We’re staying at the Vang Vieng Guest House (which just changed its name to hotel, actually) and
it’s not quite as nice as the last place. The a/c was not really blowing cold and the room was boiling hot. There was also no safe, which we had expected. We spoke to the woman at the desk and she asked someone to fix the a/c, and he did come, but in the end we ended up moving to an identical room one floor up. The a/c seems somewhat better, and there was a safe. We couldn’t get it to work when we left to check out the town, but when we came back, the lady helped us reprogram it.

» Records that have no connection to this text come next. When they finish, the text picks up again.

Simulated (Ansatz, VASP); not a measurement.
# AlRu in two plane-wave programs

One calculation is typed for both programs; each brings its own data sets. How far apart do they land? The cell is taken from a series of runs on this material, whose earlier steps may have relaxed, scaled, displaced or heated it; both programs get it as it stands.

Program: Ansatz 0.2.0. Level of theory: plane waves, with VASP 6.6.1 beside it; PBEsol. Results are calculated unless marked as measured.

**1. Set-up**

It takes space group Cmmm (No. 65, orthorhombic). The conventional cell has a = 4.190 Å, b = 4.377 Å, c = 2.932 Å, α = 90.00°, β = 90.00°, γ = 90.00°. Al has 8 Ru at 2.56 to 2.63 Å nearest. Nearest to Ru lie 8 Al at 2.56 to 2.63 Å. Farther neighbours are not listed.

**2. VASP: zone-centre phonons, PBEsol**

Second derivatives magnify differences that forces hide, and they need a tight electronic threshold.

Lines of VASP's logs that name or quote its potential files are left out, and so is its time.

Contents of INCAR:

On our walk in town, we stopped first at the information office and then walked in a circle around the main part of town. It’s rather dusty and unimpressive, and it looked like it would rain soon. We walked to the river, which required us to walk over a small bamboo bridge to get near the main river, but just as we were getting close, there was lightning. It seemed quite close, but I wasn’t sure. There was a “beach bar” nearby and we had just been talking about all the “kids” who hang out there after their
tubing, and then there was a crackle from a nearby powerline and what seemed to be a VERY close lightning strike. I decided to head for cover with our new friends in hammocks chillin’ at the beach bar to get under cover as quickly as possible. I was quite nervous and there was another nearby bolt of lightning and powerline sizzle. It was quite scary really. It didn’t start raining and eventually we headed back to town with everyone else at that point so we could stay dry. We did make it back before the rain started, but I was a bit freaked out. Quite the introduction to this town. We sat in our room for a bit and it did start to rain. I watched a little bit of Seth Myers and when it stopped we headed out for dinner, deciding to keep it simple and go to the restaurant next door. I decided to order something ridiculous – the American friend rice – just to see what it was. And wait for it – it was friend rice with hotdog and bacon cut up inside! With a whole separate hot dog, piece of bacon, and a fried egg!
Crazy. And it cost almost $5! I’m living on the edge. After dinner we went straight to the bubble tea place so I could get my first bubble tea since Christmas. I tried a weird one – chocolate. But it was good to have one again. On the walk home we saw a Siamese cat. Keeping in mind that we are close to Thailand and Thailand’s former name was Siam, it seemed pretty cool. After that we just chilled.
October 10 – I woke up today around 7am and stayed in bed for just a little while longer, snuggly in our super cold room under the covers. It was quite bright in the room but I had my eye mask on, so I could doze a little longer. When I went to bed I noticed that it was never perfectly dark in our room, since the door has slight cracks in it that go out to the hallway where there is a light. We both got up around the same time, relaxing for a bit before heading to breakfast. We both chose fried noodles. Afterwards we made a plan for the day but were slow about getting started. We
decided to walk around town looking at possible tours for tomorrow and then try to see a nearby cave.
Our first stop was TCK, a travel agency that Becky has seen reviewed that seemed quite popular. We looked at a tour that was similar to one that we could book through our guest house and we decided to go with that one. We’ll be kayaking on the river, visiting two caves, one of which had a river and we’ll tube inside, and we’ll have lunch and also visit a natural pool for swimming. It includes a lunch and is a full day tour for $14 each. We also took the opportunity to ask him about some ideas for today, and he gave us some suggestions.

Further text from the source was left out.